Note the artifacts around the arrow.

Note the artifacts around the arrow.

Above is an image taken of a preserved snowflake. It is not a very good preparation but illustrates a couple points that should be emphasized. Firstly a bit of information on the preparation itself. Snow was allowed to fall on a clean slip and over a likely specimen was dropped a solution of polyvinyl formal. Without the addition of a cover glass it was maintained at a freezing temperature for a few minutes as the resin formed a cast of the captured ice crystals in a gas permeable clear plastic. When brought indoors the water from the ice crystals was able to evaporate leaving a hollow shell that may be observed.

At the tip of the arrow we observe a large air bubble. As a result of the method of preparation the air bubble formed because of air trapped in the resin itself. The large size of the air bubble makes its identity obvious and more of a nuisance than a distraction. To the left of the arrow we see an additional bubble much smaller in size. Such bubbles will spoil any preparation but illustrate an important lesson concerning depth of focus and optical alignment very well.

In the above image the small air bubble presents with a distinct black outline. This black outline is too large to illustrate diffraction rings well, but that is the principal behind much of the following. The black portion is caused by stacked layers of out of focus image planes. As a result of the known shape (spherical, with some distortion) of air bubbles we can easily picture it in cross section, the optics of out microscope can not however provide a clear outline of the section because the layers above or below obscure the image.

The top aspect of the bubble in focus.

The top aspect of the bubble in focus.

Increasing the magnification we can easily bring the top aspect of the bubble into focus. The black outline then becomes an aid in determining the actual form of the bubble. If our lighting is truly central we are able to discern that the portion of the bubble nearest the pointer is thicker than that which is farther away, as evidenced by the more pronounced black fringe.

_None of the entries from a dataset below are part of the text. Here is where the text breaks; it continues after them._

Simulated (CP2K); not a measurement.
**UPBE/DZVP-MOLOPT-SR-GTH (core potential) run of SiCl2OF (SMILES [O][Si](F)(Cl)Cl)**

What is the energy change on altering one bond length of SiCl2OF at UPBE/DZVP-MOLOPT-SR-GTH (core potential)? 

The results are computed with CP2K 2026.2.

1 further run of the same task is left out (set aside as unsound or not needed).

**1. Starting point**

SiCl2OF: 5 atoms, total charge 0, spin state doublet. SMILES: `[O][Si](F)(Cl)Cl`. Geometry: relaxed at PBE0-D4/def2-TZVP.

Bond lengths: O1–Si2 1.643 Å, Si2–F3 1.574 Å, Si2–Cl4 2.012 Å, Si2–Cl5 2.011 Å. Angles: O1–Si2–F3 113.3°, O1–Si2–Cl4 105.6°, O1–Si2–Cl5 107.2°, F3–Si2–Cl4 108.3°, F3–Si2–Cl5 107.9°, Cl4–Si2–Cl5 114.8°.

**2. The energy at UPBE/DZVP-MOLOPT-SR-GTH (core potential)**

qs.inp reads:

If our lighting is not central then we can use the bubble to determine in which direction to move our condenser to bring it into alignment. In the above example we might take the lighting as generally central, which we can tell by observing the black fringes on the larger air bubble. However, to be truly accurate we can observe that there is a very light fringe just inside one edge of the larger bubble. Adjusting the condenser a very minor amount in the direction opposite that fringe we are able to obtain more perfectly aligned illumination.

Our condenser properly aligned provides axial lighting.

Our condenser properly aligned provides axial lighting.

Although still not entirely axial we observe that the fringe is much less in evidence. Properly aligned illumination is vital to correct interpretation of the image. We can now form a more accurate mental image of any object we elect to observe simply by sending the fine focus just above or below the image plane we wish to observe. Axial lighting provides that any dark fringes we observe will be a product of the specimen rather than an artifact of our illuminating system.